Former Detroit Pistons guard Isiah Thomas speaks at midcourt.

DETROIT, MICHIGAN - MARCH 30: Former Detroit Piston Isiah Thomas talks to the crowd during a celebration of the 1989 and 1990 World Championship Detroit Pistons at halftime during a game between the Portland Trail Blazers and Detroit Pistons at Little Caesars Arena on March 30, 2019 in Detroit, Michigan. (Photo by Gregory Shamus/Getty Images)

Most in the NBA world have the "GOAT" debate down to two superstars: Michael Jordan and LeBron James. Legendary point guard Isiah Thomas has a different take on the debate, opting for another NBA legend: Kareem Abdul Jabbar.

If you expand the debate a bit, the former Los Angeles Lakers center is a strong inclusion. Others might opt for Bill Russell, winner of 11 NBA Titles with the Boston Celtics, or his Lakers rival Wilt Chamberlain, an all-world talent who famously scored 100 points in a game and regularly produced unthinkable statlines.

Isiah Thomas doesn't think that Kareem's title will necessarily last over the next few years, though. He sees LeBron James overtaking him, as he looks to add to his own legacy in Los Angeles, citing his ability to do everything on the court at an elite level. The Lakers will be the favorite among the final four teams to win this year's NBA Finals.

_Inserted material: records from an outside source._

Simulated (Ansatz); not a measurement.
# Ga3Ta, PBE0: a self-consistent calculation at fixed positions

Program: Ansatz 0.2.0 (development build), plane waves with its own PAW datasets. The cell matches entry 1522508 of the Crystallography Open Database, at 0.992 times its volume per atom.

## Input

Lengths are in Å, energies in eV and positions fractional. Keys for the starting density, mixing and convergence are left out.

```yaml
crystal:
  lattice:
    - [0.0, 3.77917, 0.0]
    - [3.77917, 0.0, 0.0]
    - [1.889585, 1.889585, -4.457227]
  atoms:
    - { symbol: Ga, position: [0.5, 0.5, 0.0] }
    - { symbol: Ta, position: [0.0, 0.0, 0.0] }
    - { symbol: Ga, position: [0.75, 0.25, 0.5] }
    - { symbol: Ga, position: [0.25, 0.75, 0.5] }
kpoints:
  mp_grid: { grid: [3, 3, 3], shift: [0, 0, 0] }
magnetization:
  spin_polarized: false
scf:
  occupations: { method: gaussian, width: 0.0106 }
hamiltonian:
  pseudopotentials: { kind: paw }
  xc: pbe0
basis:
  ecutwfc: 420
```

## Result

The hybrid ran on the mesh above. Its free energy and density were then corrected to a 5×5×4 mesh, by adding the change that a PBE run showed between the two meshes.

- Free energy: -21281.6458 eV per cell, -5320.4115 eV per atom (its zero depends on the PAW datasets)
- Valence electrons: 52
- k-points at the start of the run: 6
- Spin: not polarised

“I admire his insatiable appetite to be on top and stay on top,” Thomas said of LeBron, in a new interview with Sports Illustrated. “I’ve never seen a player dominate so many statistical categories. We’ve had players dominate certain areas, but we’ve never seen a player that truly does it all. And he’s done it, without fail, for 17 years. For now, Kareem is the best that’s ever done it. But by the time he’s done, LeBron James will be the best we have ever seen play the game of basketball.”

Also of note is the absence of Michael Jordan in the conversation, on Thomas' part. The two superstars shared a fierce rivalry during their time in the league, and Jordan is famously not fond of Thomas or his famous Detroit Pistons teams. That became even more evident this year, with the ESPN documentary series The Last Dance.

Considering his elite status in the NBA, Thomas was asked if he was hurt by his portrayal in the Michael Jordan–led The Last Dance documentary, which carefully chose its details, painting a narrative of Jordan as the hero and Thomas as the villain.

“I thought we played basketball and everybody went home,” said Thomas. “To feel that way after all these years, the level of whatever he’s carrying around, I think all of us who watched it were a little shocked by it.”

Only he knows if that is why he leaves Jordan out of the "Greatest of All-Time" discussion, where so many others consider it a settled debate in his favor.